A review by couldbestephen
New Haven by Adam Kirstein

1.0

Reviews are not for authors. That being said, there’s a part of me hoping that Adam Kirsten reads this and understands what a horrifically bad book he wrote. This bland dystopian fails to deliver a compelling story and doesn’t have a message of its own to stand on. I do not recommend this novel and would actively warn people against reading it.

This novel was marketed as a YA thriller where “The Hunger Games” meets “The Handmaids Tale.”  Do not be fooled. This book is not YA and you will see nothing that meaningfully resembles either book in Dr Kirstein’s novel. I have no idea where The Hunger Games comparison comes from. The Handmaids Tale shows up near the end of the book, when the author decides his book needed to be more misogynistic for absolutely no reason. New Haven is more like A Brave New World and 1984, if both of those novels were materially worse and offered no political commentary. The author does not address or deconstruct the deep misogyny (the female characters in this book are treated horrifically for no apparent reason other than shock value) and antisemitic tropes (a blood drinking evil shadow cabal runs New Haven) present in his book. The main point of conflict in this novel is that the authoritarian government, known as The Leadership, is bad and should therefore be overthrown. It’s so painfully bland and uninspired, you wonder why Dr Kirstein thought this story was worth putting on paper.

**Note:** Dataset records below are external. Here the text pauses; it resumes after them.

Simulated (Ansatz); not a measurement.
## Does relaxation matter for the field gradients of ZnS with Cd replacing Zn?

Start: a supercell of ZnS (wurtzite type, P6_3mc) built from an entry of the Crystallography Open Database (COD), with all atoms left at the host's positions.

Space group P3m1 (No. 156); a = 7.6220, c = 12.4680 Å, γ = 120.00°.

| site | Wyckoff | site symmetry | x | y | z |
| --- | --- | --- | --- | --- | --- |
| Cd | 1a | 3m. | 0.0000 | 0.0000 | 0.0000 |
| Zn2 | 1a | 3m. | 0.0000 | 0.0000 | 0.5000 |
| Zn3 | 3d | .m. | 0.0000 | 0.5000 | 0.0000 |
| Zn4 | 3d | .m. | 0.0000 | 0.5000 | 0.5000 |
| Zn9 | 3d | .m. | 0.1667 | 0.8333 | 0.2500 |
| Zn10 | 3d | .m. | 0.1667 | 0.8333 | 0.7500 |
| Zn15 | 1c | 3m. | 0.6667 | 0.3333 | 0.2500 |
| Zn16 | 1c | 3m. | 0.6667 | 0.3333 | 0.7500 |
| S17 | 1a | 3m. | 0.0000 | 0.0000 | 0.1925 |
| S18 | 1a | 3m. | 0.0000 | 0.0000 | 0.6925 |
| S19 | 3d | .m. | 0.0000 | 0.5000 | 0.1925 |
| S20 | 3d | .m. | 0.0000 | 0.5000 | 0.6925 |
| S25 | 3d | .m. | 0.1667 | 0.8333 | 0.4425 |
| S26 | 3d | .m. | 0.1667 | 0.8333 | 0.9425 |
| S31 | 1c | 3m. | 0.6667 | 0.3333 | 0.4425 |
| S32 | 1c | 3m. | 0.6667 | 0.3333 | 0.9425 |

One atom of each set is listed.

A reviewer on Amazon talked about how this work could have used an edit pass or two more before publishing to fix the typos and grammatical errors. I think Dr Kirstein needs to take several creative and general writing classes. The general prose feels like it was written by a middle school/high school fan-fiction author. Misplaced or missing commas run rampant. The author has very little idea of how write dialogue (please learn how to use quotation marks before publishing your novel). His characters are flat. The plot is so bland it hurts. As an avid reader and someone who studies English in college, this is a painfully bad read. 

Dystopian novels work as “warnings for the future” because they are reexamining issues we currently face. The Hunger Games is about the dangers of turning trauma into entertainment and the cost of necessary revolutions. The Handmaids Tale cautions us against governments that make religious texts the cornerstone of their political system. This book has nothing. It’s empty. It wants to be a spiritual successor to 1984, but just because you have a big bad government that sees all doesn’t mean you have anything more than the world’s simplest take on what some of the greatest dystopian fiction has already said.